CNBC and the other financial television networks often feature portfolio managers or analysts who discuss the merits of investing in individual stocks. Usually, at the end of the guest’s segment, there will be a graphic that shows whether or not the guest or the guest’s employer owns long or short positions in the stocks they discussed. This is called Conflict Disclosure. If, for instance, the guest makes bullish comments about a company but then it is disclosed that they already own stock in that company, then the guest’s comments should be taken with a grain of salt. However, if they don’t own the stock, then perhaps the positive comments are not self-serving.
In Financial Planning, the conflict may come when the planner might get a commission directly from selling a particular product. Often this will come in the field of insurance. Insurance brokers are almost always paid by commission, so a conflict is very hard to avoid if you purchase an insurance product. Commission is not a bad word as long as you understand what the commission is and to what extent your advisor benefits from the commission.

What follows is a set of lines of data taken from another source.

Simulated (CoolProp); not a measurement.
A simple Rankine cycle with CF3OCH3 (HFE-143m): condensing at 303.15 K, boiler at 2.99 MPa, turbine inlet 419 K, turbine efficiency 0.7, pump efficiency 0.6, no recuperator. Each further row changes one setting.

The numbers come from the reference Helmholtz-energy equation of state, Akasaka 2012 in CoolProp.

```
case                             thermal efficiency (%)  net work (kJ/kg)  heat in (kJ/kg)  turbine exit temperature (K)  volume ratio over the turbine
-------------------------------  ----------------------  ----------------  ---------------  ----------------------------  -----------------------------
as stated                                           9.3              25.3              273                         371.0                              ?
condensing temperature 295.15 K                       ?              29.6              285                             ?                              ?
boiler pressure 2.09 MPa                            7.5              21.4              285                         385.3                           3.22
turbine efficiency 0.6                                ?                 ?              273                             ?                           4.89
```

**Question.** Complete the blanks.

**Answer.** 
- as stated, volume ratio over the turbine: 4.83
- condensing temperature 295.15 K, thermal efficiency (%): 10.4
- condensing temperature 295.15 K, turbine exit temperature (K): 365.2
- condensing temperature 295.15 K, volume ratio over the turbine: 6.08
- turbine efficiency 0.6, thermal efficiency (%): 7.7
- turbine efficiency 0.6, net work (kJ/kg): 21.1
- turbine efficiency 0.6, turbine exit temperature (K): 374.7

Another potential financial planning conflict happens when your advisor is paid an Assets Under Management (AUM) fee. Let’s say your advisor is paid 1% annually of your AUM, which is a typical fee amount. In that case, your advisor is incentivized to keep money in the account rather than move it elsewhere. What if the best thing for you may be to gift a large portion of your assets to a child or to a family trust which may not fall under the management of your advisor? Your advisor has a conflict. An advisor that collects an AUM fee can still call themselves Fee-Only, so it is not as easy as just going with a Fee-Only advisor. As with a commission, an AUM fee is not bad as long as you understand it and know that your advisor will want to keep the AUM rather than suggest it get moved out from under their management.
Conflicts are not a bad thing as long as they are disclosed. You just need to understand what you are getting yourself into and what the ramifications of the conflicts are to you. If you are a suspicious sort and want to avoid all conflicts, go with a Fee-Only financial planner and negotiate the fee that you are paying them up front. Like in any other endeavor, you tend to get what you pay for, so opting for the least expensive route may not be the best option for you even though it may mean no conflicts. As for my firm, I don’t have an insurance license and I don’t get paid a commission for products that I recommend, so I am about as unconflicted as you can get, although maybe not the least expensive. I will collect an AUM fee if you opt to enter into an actively-managed account situation with me but the fee would only be on the money in that account.